Data Protection - Master in Cyber Security (UPC)
Jorge L. Villar, 2025
The most commonly used hash functions are probably implemented in any personal computer. In a typical Linux installation, the following command line tools compute the hash digest of a file:
$ md5sum foo.dat
It uses the hash function MD5 (nowadays considered insecure) to compute the digest of the file foo.dat and output the result in a printable (text) format.
Similar commands exist for the other common hash functions, like
shasum
or
sha1sum
,
sha256sum
and
sha3sum
. Probably the last one needs the installation of extra packages.
Another example of use of the previous command is
$ echo -n | md5sum
that produces the output
d41d8cd98f00b204e9800998ecf8427e -
corresponding to the MD5 value of the empty file.
You can also compute the different hash values for a collection of files. For instance,
$ md5sum *
will produce a list of all the files in the working directory along with with their corresponding hashes.
For more details, refer to the
man
pages of the commands.
You can also use the command line tool
openssl
to compute digests of files.
For instance,
$ echo -n 'Hello world!' | openssl dgst -md5 -binary | xxd
computes the MD5 value corresponding to the ASCII string “Hello world!”. The result produced by the call to
openssl
is in binary format, and in the example it is processed by
xxd
to produce the following printable output:
00000000: 86fb 269d 190d 2c85 f6e0 468c eca4 2a20 ..&...,...F...*
There are other options of
openssl dgst
(used instead of
-binary
) that produces different output formats (e.g.,
-hex
produces a printable hexadecimal output).

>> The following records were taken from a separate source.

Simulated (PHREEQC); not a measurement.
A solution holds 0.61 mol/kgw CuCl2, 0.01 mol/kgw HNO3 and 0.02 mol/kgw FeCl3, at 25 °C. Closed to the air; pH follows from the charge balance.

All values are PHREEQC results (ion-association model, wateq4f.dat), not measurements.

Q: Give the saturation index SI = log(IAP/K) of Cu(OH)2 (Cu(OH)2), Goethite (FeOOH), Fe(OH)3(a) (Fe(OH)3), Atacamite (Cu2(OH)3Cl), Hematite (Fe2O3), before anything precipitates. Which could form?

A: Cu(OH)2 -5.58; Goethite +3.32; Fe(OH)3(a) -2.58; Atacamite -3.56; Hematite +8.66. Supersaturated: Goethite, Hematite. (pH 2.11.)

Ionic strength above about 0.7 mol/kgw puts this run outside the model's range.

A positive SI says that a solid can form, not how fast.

You can also select other (more secure) hash functions by replacing
-md5
with
-sha1
,
-sha256
, etc.
Another way to use hash functions with OpenSSL is directly accessing their implementation in the OpenSSL libraries from your C or C++ programs. In that case, you will need the corresponding C header files, that can be installed in your computer from the OpenSSL development package, with
$ sudo apt-get install libssl-dev
For instance, the header file for the MD5 implementation can be accessed in your C program with
#include <openssl/md5.h>
Some well-known message authentication codes, like CMAC or HMAC, are implemented in OpenSSL. For instance, you can compute the CMAC of a message with the following command:
$ mykey=00112233445566778899aabbccddeeff
$ echo -n 'Hello world!' | openssl dgst -mac cmac -macopt cipher:aes-128-cbc -macopt hexkey:$mykey
which produces the output
(stdin)= fcae3b5af732a72611ce06b9f680db72
The option
-macopt
is used to specify the parameters of CMAC, like the block cipher and the key, with the syntax
-macopt name:value
. The length of the key must match the one required by the specified block cipher.
If you want to compute the CMAC of a file (not the standard input), you only need to provide the filename:
$ openssl dgst -mac cmac -macopt cipher:aes-128-cbc -macopt hexkey:$mykey -binary foo.dat | xxd
In this example, the call to
openssl
produces binary output, and it is converted to a printable representation with
xxd
.
The use of HMAC is simpler, because it is the default choice for a MAC algorithm in OpenSSL.
$ echo -n 'Hello world!' | openssl dgst -hmac "My secret key"
Here, the key is specified, as an ASCII string, in the
-hmac
option, and there is no restriction on its size (because of the flexible specification of the algorithm HMAC).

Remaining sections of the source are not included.